Creamy Baked Tilapia Spinach Casserole

Creamy Baked Tilapia Spinach Casserole

Creamy Baked Tilapia Spinach Casserole

This casserole is a flavorful and easy weeknight meal. The creamy sauce and wilted spinach complement the delicate tilapia, making for a satisfying dish.

Ingredients:

  • For the tilapia:

    • 4 (4-6 ounce) tilapia fillets (about 1 pound)
    • 1 tablespoon olive oil
    • Salt and freshly ground black pepper
  • For the spinach:

    • 8 ounces fresh spinach
    • 2 cloves garlic, minced
    • 1 tablespoon butter
  • For the creamy sauce:

    • 1/2 cup mayonnaise
    • 1/2 cup sour cream
    • 1/2 cup grated Parmesan cheese
    • 1/4 cup chopped fresh parsley
    • 1 teaspoon dried thyme
    • 1/4 teaspoon garlic powder
    • Salt and freshly ground black pepper to taste
  • Topping:

    • 1/2 cup panko breadcrumbs
    • 2 tablespoons grated Parmesan cheese

Cooking Guide:

  1. Preheat oven to 400°F (200°C). Lightly grease a 9×13 inch baking dish.

  2. Prepare the tilapia: Pat the tilapia fillets dry with paper towels. Season both sides with salt and pepper. Drizzle with olive oil.

  3. Sauté the spinach: In a large skillet, melt butter over medium heat. Add garlic and cook for 30 seconds, until fragrant. Add spinach and cook, stirring constantly, until wilted, about 2 minutes. Season with salt and pepper. Spread the spinach evenly in the prepared baking dish.

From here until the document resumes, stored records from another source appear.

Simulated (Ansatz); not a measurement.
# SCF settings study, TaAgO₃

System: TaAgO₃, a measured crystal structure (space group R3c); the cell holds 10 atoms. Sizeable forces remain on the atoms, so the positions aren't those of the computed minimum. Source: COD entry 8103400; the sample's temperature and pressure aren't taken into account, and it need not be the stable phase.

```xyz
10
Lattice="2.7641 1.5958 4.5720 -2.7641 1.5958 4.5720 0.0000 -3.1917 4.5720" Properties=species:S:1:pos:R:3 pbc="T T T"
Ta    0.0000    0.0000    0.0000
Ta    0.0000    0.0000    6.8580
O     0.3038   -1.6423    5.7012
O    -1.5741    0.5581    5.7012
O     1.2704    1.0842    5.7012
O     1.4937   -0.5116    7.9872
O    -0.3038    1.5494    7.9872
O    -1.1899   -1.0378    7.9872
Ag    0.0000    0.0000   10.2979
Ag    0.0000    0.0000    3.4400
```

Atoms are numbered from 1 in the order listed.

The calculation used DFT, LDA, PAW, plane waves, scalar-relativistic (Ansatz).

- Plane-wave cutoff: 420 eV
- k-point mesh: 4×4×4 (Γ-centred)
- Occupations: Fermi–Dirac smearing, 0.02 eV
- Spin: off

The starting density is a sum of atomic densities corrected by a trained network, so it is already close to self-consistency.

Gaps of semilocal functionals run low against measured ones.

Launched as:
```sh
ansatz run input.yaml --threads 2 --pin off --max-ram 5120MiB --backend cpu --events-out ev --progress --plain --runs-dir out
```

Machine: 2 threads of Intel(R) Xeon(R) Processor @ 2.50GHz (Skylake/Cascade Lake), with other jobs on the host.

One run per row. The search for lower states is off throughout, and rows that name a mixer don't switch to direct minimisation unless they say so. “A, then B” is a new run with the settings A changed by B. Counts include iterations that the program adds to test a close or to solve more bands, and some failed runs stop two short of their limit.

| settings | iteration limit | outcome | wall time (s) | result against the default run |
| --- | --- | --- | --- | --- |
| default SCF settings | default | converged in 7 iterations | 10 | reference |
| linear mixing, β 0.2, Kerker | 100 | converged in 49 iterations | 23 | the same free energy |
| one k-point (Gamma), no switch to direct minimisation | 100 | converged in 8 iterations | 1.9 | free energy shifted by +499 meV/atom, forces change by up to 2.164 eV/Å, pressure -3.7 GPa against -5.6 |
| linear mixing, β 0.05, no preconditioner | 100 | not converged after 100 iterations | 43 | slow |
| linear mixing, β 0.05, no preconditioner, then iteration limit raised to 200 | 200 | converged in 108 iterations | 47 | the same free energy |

  4. Make the sauce: In a medium bowl, whisk together mayonnaise, sour cream, Parmesan cheese, parsley, thyme, garlic powder, salt, and pepper. Pour the sauce evenly over the spinach.

  5. Assemble and bake: Arrange the tilapia fillets on top of the sauce. In a small bowl, combine panko breadcrumbs and remaining Parmesan cheese. Sprinkle the breadcrumb mixture evenly over the casserole.

  6. Bake for 15-20 minutes, or until the tilapia is cooked through and the breadcrumbs are golden brown. The internal temperature of the tilapia should reach 145°F (63°C).

  7. Let the casserole cool for a few minutes before serving.

Tips:

  • You can substitute cod or haddock for the tilapia.
  • For a richer sauce, use full-fat sour cream.
  • If you don’t have fresh parsley, use 1 teaspoon dried parsley.
  • For a crispy topping, broil the casserole for the last minute of cooking. Watch closely to avoid burning the breadcrumbs.
  • Serve the casserole with rice, couscous, or quinoa. You can also add a side salad for a complete meal.
  • Leftovers can be stored in an airtight container in the refrigerator for up to 3 days.